Case Report: [2003] 3WLR 705; (2003) UKHL 47
The facts: The claimant had been seriously injured when he dived into a pond in a country park.
Decision: This is an English case, but an authoritative House of Lords determination, which discusses and applies the Scottish approach to cases on liability for injuries from natural hazards out of doors. The claimant had been successful in obtaining compensation for his injuries in the lower courts and the Council appealed to the House of Lords. The House of Lords allowed the appeal by the Council. They said that the claimant had voluntarily engaged in an activity which was inherently dangerous and that there was no duty on the Council to take steps to prevent people from diving, or to warn people about dangers that were perfectly obvious. An occupier has no duty to provide protection against an obvious danger arising on his land, arising from a natural feature such as a lake or a cliff. However, Lord Hutton said that there might be exceptional cases where a claimant might be able to establish that a hazard from a natural feature was sufficiently great that it required the occupier to take steps to protect people, e.g. a particularly dangerous cliff-top path from which people had already fallen.

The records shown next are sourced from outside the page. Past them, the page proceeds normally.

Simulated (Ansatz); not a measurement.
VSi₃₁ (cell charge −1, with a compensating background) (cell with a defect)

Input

Lord Scott said (at p. 735) “Of course there is some risk of accidents arising out of the joie-de-vivre of the young. But that is no reason for imposing a grey and dull safety regime on everyone”.
Lord Hoffman said:
“I think it will be extremely rare for an occupier of land to be under a duty to prevent people from taking risks which are inherent in the activities they freely choose to undertake upon the land. If people want to climb mountains, go hang gliding or swim or dive in ponds or lakes, that is their affair. Of course the landowner may for his own reasons wish to prohibit such activities. He may think that they are a danger or inconvenience to himself or others. Or he may take a paternalistic view and prefer people not to undertake risky activities on his land. He is entitled to impose such conditions, as the Council did by prohibiting swimming. But the law does not require him to do so.”